You know they're out of control when you set your alarm to go off early on Saturday morning, get dressed in already-dirty clothes, apply bug repellent, put on an old hat and your mud shoes and head out to the garden, which hasn't been weeded recently -- then at the sight of it, you decided to make pancakes or take a walk instead.

It's just too much. The weeds are up to my thighs, my garden a green jungle instead of the carefully defined sections I had tilled and planted earlier this year. Chaos rules. I avoided it all weekend and now the worst... more rain. I'm tempted to go out and just mow between my vegetables and then attack another item on my to-do list. I'll get to it one of these mornings, but at that moment, I felt defeated, picked a few peapods and went back inside.

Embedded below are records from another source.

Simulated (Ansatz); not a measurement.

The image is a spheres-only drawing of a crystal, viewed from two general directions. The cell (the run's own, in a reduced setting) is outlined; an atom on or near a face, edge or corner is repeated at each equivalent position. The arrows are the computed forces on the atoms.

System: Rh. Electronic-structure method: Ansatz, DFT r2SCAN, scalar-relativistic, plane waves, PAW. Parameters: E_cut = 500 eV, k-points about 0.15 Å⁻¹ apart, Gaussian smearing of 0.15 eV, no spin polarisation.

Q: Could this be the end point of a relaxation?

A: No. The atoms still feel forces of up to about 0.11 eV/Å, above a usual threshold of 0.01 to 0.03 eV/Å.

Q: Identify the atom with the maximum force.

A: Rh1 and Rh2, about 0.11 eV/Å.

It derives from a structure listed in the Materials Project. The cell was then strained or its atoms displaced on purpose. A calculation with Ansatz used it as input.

At the close of a weekend trip to Onset on the Cape about 15 years ago, I noticed a load of seaweed on the beach and decided I'd like to take some home to use as a mulch for my tomatoes. It was the variety that looks like a tangled cassette tape. So I stuffed two trash bags and tossed them into the trunk. (NOTE: Use caution or garden gloves if you do this. Once while doing the same in Narragansett, something pricked my finger and I envisioned a discarded hypodermic needle, but on closer look, I found it to be nothing more than a rose stem.)

We were in a heat wave so when I got home from the Cape, the smell of the seaweed was pungent. I placed it all around the bases of my tomato plants. I don't know if the seaweed was responsible, but I had great tomatoes that year and it kept weeds down as well as any mulch would. It was very absorbent, too, unlike the straw I'd always used. In a search to identify the variety of seaweed (I was unsuccessful), I found a recipe for candied seaweed , among others. Somehow, the topic always turns back around to eating...

I use straw for mulch now because we have a rabbit. It's a great mulch, but I didn't put enough in the areas between garden sections where the weeds are now residing comfortably. Only problem with that is I have sunflowers and a few pumpkins in the garden now, too! I can't think of everything.